Questions about word embedding(word2vec) [closed] - neural-network

Closed. This question needs to be more focused. It is not currently accepting answers.
Want to improve this question? Update the question so it focuses on one problem only by editing this post.
Closed 3 years ago.
Improve this question
I am trying to understand word2vec(word embedding) architecture, and I have few questions about it:
first, why is word2vec model considered a log-linear model? Is it because it uses a soft max at output layer?
second, why does word2vec remove hidden layer? Is it just because of computational complexity?
third, why does word2vec not use activation function? (as compared to NNLM(Neural Network Language Model).

first, why word2vec model is log-linear model? because it uses a soft max at output layer?
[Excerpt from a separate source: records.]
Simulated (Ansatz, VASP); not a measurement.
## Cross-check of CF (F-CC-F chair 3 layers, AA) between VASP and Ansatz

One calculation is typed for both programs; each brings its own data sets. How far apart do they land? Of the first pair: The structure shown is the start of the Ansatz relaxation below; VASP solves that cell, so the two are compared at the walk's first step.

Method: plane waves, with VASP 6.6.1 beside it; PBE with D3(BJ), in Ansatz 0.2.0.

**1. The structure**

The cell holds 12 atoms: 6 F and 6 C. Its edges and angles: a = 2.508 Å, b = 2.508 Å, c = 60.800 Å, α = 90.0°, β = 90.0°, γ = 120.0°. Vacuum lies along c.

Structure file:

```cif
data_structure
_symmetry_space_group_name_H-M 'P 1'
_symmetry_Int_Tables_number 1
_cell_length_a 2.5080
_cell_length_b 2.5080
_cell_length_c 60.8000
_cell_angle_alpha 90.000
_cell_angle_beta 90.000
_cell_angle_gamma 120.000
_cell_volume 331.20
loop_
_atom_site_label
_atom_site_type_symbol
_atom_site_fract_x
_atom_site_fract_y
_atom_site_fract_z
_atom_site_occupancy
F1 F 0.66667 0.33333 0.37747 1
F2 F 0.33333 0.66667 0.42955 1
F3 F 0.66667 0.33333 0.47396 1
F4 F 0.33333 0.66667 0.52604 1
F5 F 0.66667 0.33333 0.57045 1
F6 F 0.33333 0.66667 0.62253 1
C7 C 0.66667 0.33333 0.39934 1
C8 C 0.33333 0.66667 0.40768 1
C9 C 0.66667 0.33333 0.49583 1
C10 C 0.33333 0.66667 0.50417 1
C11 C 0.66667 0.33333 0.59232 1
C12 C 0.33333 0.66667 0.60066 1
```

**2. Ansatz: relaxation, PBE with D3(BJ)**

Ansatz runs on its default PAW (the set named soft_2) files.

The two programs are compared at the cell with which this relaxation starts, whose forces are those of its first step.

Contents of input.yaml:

Exactly, softmax is a log-linear classification model. The intent is to obtain values at the output that can be considered a posterior probability distribution
second, why word2vec removes hidden layer? it just because of
computational complexity?
third, why word2ved don't use activation function? compare for
NNLM(Neural Network Language Model).
I think your second and third question are linked in the sense that an extra hidden layer and an activation function would make the model more complex than necessary. Note that while no activation is explicitly formulated, we could consider it to be a linear classification function. It appears that the dependencies that the word2vec models try to model can be achieved with a linear relation between the input words.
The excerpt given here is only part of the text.